Tribute band or original music? It’s a choice Atlanta’s ticket-buying audience has to make these days, whether to go see nameless musicians recreate a favorite band’s music in concert or go see a group of musicians trying to make a name for themselves crafting original songs while building their chops.

Between now and the end of March, up to 50 tribute bands are booked in Atlanta, from major concert venues to smaller bars and local hang-outs. The Variety Playhouse, City Winery, the Vista Room, Terminal West … they all offer tribute bands in the coming weeks; Smith’s Olde Bar even presenting a weekend festival of them.
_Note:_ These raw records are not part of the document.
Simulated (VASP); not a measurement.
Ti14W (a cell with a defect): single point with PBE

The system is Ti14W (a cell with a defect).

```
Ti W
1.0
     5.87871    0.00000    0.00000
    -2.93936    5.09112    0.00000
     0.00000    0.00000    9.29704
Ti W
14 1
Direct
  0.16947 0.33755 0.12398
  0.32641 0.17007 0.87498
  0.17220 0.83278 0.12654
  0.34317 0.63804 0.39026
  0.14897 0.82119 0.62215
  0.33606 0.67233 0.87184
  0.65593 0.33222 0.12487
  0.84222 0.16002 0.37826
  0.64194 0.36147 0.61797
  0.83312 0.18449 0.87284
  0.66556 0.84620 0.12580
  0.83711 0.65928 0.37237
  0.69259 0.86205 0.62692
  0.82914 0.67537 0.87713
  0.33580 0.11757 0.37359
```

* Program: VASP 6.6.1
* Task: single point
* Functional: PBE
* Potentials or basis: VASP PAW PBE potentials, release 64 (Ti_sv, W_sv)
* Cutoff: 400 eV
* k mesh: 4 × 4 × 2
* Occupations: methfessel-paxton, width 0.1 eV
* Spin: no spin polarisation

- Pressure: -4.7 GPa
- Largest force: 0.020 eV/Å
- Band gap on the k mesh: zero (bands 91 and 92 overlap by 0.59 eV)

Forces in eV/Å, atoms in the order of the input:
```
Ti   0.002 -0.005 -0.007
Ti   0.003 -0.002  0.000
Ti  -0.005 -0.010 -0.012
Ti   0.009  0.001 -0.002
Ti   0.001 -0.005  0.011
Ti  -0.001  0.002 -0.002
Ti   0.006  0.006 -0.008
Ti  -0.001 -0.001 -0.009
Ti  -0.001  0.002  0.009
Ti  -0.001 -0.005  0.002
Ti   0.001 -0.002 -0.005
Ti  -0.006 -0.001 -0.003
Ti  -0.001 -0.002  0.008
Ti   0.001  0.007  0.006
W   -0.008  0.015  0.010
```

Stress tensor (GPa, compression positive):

It was in the late ’80s/early ’90s that ads for the Machine, a Pink Floyd tribute band, first started appearing for their shows at the Variety Playhouse. It seemed innocuous enough. A group of New York-based musicians, huge Pink Floyd fans, decided to take their obsession on the road and amaze other fans of the British band. And why not? At the time, Pink Floyd was in a state of disarray, Roger Waters having left the group and declaring the end of the band, only to find that former band mates David Gilmour and Nick Mason decided to carry on without him. During the ensuing legal battles, fans wanted to experience Pink Floyd’s music and theatrical stage presentations live — and the Machine fit the bill.

Of course, a band like the Machine was not taken seriously by any self-respecting rock critic. For all intents and purposes, they were nothing more than a copy band, playing other people’s music with studio-like precision to recreate the experience for a new generation.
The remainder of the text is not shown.